September 4, 2006
Discovery network mourns Irwin, plans tribute
By Mark Felsenthal
WASHINGTON (Reuters) - Television company Discovery
Communications Inc. on Monday said it mourned the loss of
"Crocodile Hunter" Steve Irwin, the Australian talent who
cemented its reputation, and said it planned a marathon showing
of his programs among other tributes.
Irwin, who died earlier on Monday at 44 after being stabbed
in the chest by a stingray in Australia while on a filming
expedition for Discovery's Animal Planet network, helped bring
it worldwide attention, the company said in a statement.
"His show was one of the first true breakout hits, not only
for Animal Planet, but for our company," said Annie Howell, a
spokeswoman for the parent company, Discovery Communications of
Silver Spring, Maryland.
Irwin's program was among the initial offerings on the
fledgling Animal Planet network when it was launched in 1996,
said Maureen Smith, general manager for Animal Planet U.S.
Ratings spiked and the company realized it had a hit.
"He became part of pop culture very quickly," Smith said.
Outside the United States, Animal Planet is available in
160 countries in Europe, Asia, Latin America, Africa and the
Middle East with programming in 24 different languages,
Discovery said. The network reaches 88 million households in
the United States.
Discovery Communications is 50 percent owned by publicly
listed Discovery Holding Co.
Animal Planet is scheduled to air tributes to Irwin
beginning at 6 p.m. EDT. Animal Planet U.S. and Animal Planet
International plan to air a marathon featuring highlights of
Irwin's more than 200 appearances on Discovery networks shows.
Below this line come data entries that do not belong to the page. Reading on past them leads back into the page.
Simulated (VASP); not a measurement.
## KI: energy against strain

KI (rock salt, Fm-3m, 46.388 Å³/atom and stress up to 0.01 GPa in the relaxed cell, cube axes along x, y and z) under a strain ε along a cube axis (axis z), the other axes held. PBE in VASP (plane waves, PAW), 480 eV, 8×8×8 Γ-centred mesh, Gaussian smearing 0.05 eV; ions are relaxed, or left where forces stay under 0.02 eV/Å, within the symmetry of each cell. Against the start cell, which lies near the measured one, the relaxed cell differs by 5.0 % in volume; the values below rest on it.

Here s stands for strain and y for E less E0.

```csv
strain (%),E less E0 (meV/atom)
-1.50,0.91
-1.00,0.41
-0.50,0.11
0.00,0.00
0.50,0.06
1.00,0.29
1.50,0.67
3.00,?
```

Irwin leaves behind several uncompleted projects, including
the one he was working on at the time of his death, Smith said.
However, he and his production partner John Stainton have a
trove of material that has not been aired, she added. In
addition, Irwin had several programs in post-production,
including two travel shows, she said.
Irwin's existing series will continue to air for some time,
Discovery plans to rename a garden at its headquarters for
Irwin and establish a fund in his honor to support wildlife
conservation and the education of Bindi and Bob Irwin, his
"He'll always be a part of Discovery," said William
Campbell, Discovery Networks U.S., on CNN.